0.10.2 (2024-03-21)#

Features#

  • Add support of Pydantic v2. (#230)

Improvements#

  • Improve database connections documentation:
    • Add “Types” section describing mapping between Clickhouse and Spark types

    • Add “Prerequisites” section describing different aspects of connecting to Clickhouse

    • Separate documentation of DBReader and .sql() / .pipeline(...)

    • Add examples for .fetch() and .execute() (#211, #228, #229, #233, #234, #235, #236, #240)

  • Add notes to Greenplum documentation about issues with IP resolution and building gpfdist URL (#228)

  • Allow calling MongoDB.pipeline(...) with passing just collection name, without explicit aggregation pipeline. (#237)

  • Update default Postgres(extra={...}) to include {"stringtype": "unspecified"} option. This allows to write text data to non-text column (or vice versa), relying to Postgres cast capabilities.

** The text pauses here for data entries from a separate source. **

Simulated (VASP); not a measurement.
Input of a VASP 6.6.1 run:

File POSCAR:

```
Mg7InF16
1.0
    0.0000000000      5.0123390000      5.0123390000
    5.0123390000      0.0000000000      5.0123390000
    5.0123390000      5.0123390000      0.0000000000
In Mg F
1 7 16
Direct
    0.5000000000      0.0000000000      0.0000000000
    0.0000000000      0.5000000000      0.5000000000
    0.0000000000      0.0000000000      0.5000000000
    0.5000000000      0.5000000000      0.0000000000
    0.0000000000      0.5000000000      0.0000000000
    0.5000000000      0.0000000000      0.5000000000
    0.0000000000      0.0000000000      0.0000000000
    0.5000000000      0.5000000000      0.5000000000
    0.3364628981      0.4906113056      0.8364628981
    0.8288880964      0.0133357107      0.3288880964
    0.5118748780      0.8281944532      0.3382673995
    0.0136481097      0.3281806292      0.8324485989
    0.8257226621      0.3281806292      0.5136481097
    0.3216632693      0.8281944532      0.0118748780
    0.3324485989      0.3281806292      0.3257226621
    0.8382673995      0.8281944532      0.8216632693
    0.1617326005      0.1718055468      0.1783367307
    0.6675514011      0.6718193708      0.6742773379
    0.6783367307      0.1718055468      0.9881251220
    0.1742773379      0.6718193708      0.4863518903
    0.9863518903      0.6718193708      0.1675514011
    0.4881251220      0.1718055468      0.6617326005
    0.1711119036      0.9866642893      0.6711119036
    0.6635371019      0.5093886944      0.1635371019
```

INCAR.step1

    For example, now it is possible to read column of type money as Spark’s StringType(), and write it back to the same column, without using intermediate columns or tables. (#229)

Bug Fixes#

  • Return back handling of DBReader(columns="string"). This was a valid syntax up to v0.10 release, but it was removed because most of users neved used it. It looks that we were wrong, returning this behavior back, but with deprecation warning. (#238)

  • Downgrade Greenplum package version from 2.3.0 to 2.2.0. (#239)

    This is because version 2.3.0 introduced issues with writing data to Greenplum 6.x. Connector can open transaction with SELECT * FROM table LIMIT 0 query, but does not close it, which leads to deadlocks.

    For using this connector with Greenplum 7.x, please pass package version explicitly:

    maven_packages = Greenplum.get_packages(package_version="2.3.0", ...)